Quasiparticles of the Heisenberg spin-1/2 chain — spinons — represent the best experimentally accessible example of fractionalized excitations known to date. Dynamic spin response of the spin chain is typically dominated by the broad multi-spinon continuum that often masks subtle features, such as continuum edge singularities, induced by the interaction between spinons. This, however, is not the case in the small momentum region of the magnetized spin chain where strong interaction between spinons leads to qualitative changes to the response.
I present hydrodynamic theory of the dynamic spin susceptibility of the antiferromagnetic spin-1/2 XXZ Heisenberg chain in external magnetic field. The theory is based on equations of motion for magnetization densities and currents that follow from Kac-Moody algebra of spin current operators. We find that backscattering interaction between spinons strongly affects dynamic response and produces finite energy splitting between optical branches of excitations at small momenta.

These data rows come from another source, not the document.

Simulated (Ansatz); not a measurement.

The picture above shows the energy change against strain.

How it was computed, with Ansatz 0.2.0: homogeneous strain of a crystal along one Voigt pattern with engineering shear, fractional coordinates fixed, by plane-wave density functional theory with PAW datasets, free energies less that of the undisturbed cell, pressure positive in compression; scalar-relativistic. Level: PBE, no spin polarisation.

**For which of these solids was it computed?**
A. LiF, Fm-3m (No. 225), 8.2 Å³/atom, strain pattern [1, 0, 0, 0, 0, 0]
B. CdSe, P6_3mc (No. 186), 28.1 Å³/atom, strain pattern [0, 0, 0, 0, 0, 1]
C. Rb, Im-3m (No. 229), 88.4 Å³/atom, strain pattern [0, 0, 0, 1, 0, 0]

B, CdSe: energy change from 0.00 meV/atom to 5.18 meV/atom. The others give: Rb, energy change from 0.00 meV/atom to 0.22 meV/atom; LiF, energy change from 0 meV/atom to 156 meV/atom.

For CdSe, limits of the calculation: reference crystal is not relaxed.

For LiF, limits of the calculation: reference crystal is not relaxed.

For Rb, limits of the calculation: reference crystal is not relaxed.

Next, I describe experimental verification of our findings by the electron spin resonance (ESR) experiments on a model material K2CuSO4Br2. Here we exploit the unique feature of the material — the uniform DM interaction between chain’s spins — in order to access small momentum regime of the dynamic spin susceptibility. By measuring interaction-induced splitting between the two components of the ESR doublet we directly determine the magnitude of the marginally irrelevant backscattering interaction between spinons for the first time ever.
I conclude by outlining another, transport, probe of spinon dynamics via a spin Seebeck effect and describe inadequacies of the previous theoretical approximations.
Overall, our results emphasize the importance of interactions between spinons for the quantitative description of the dynamic response of the spin liquid and point out an intriguing similarity between the one-dimensional interacting liquid of neutral spinons and the Landau Fermi liquid of electrons.